In a blog post that otherwise makes some very important points about the organisation of the sport of professional cycling Johan Bruyneel takes an unfortunate detour in order to buttress his argument for a unified sport.
According to Bruyneel, an important reason for bringing all of the sport's stakeholders together is to present a unified face to an allegedly hostile media intent on bringing the sport into disrepute via it's reports on doping issues.

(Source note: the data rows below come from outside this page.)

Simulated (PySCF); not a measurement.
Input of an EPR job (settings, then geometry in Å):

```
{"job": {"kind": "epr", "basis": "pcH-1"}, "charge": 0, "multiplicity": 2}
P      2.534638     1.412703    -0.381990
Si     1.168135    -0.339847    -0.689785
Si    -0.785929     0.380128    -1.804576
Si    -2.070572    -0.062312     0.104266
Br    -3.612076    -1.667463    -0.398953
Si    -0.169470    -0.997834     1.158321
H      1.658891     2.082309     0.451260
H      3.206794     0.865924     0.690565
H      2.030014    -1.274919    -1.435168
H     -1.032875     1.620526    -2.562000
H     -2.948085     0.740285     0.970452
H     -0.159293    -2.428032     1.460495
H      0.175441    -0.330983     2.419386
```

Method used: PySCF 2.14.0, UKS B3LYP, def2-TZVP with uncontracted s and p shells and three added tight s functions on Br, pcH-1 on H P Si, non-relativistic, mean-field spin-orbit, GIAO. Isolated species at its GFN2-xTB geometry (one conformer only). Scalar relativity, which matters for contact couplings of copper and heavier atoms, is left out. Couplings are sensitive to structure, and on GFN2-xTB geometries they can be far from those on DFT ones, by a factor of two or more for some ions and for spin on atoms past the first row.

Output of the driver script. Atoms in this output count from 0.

"Why do doping rumors about cycling appear first in the media and not in many other sports? It is precisely because we are not organized. As we have no defense mechanism, we are an easy victim. It is easy for some media to attack cycling. How many names were associated with a doping affair via the media in the past two years while there was never any evidence? Look how "Le Monde" was tackled by Real Madrid and FC Barcelona. The French newspaper had a story about the Spanish football clubs being clients of the blood bank of Eufemiano Fuentes. I have lived for several years in Madrid and I know how these clubs hate each other but... they are smart enough to support each other when their same interests have to be defended. Together they attacked "Le Monde." A claim of 300,000 euros was imposed to the newspaper. I am convinced that the media will think twice before they will again attack some Spanish football clubs."
Talk about shooting the messenger. And talk about bad timing, this being written only a week prior to our latest doping scandal.
One would think a more important reason for organising the sport would be to ensure that riders who reach the highest level are able to do so free of the temptations to dope - putting in place an effective duty of care that will be observed by everyone - not burying the bad news under a flurry of writs.
Interestingly, Bruyneel also asks us how many names were associated with a doping affair via the media in the past two years while there was never any evidence.
I'd like to turn this around - exactly how many of these rumours have turned out to be false?
There sure seems to be a large number of cyclists that were rumoured to be doping and were eventually suspended due to testing or through their own admissions.
Where should we start? How about Ivan Basso, whose involvement in Operation Puerto was rumoured then finally admitted. Or Tyler Hamilton, who recently fessed up to taking a banned substance two weeks after it was rumoured he had failed a doping test at the Tour of California.
The issue isn't the media, it's the lack of due process and confidentiality by anti-doping authorities - and quite often sporting bodies.
By the way, Twittering every time the testers show up at your door doesn't help that process much either.
I understand that sport is the toy department of life, a fun distraction from the daily grind, a back page respite from the bad news headlines, but this is starting to get serious because it involves the bigger issues of society and culture.
Things like money, power, ethics, responsibility, transparency and fairness. We expect media to look critically at these in other areas of society, why not sport?
We need a (cycling) media that can fearlessly ask the tough questions of our biggest names and to expose those who don't have the best interests of the sport in mind.
Or is it that everyone prefers a daily dose of hagiography and fawning admiration with their morning tea? I don't, do you?
Doping is eating cycling alive, we're all fed up, but it's not the media forcing the cyclists to dope or the teams to turn a blind eye to it, it's the people within the sport that are doing it to themselves.
I have an absolute respect for what Johan Bruyneel has done in the sport of cycling, but I think he's wrong in shooting the media messenger.
Like art, media is a reflection of society and right now it is only reflecting the sport back to itself.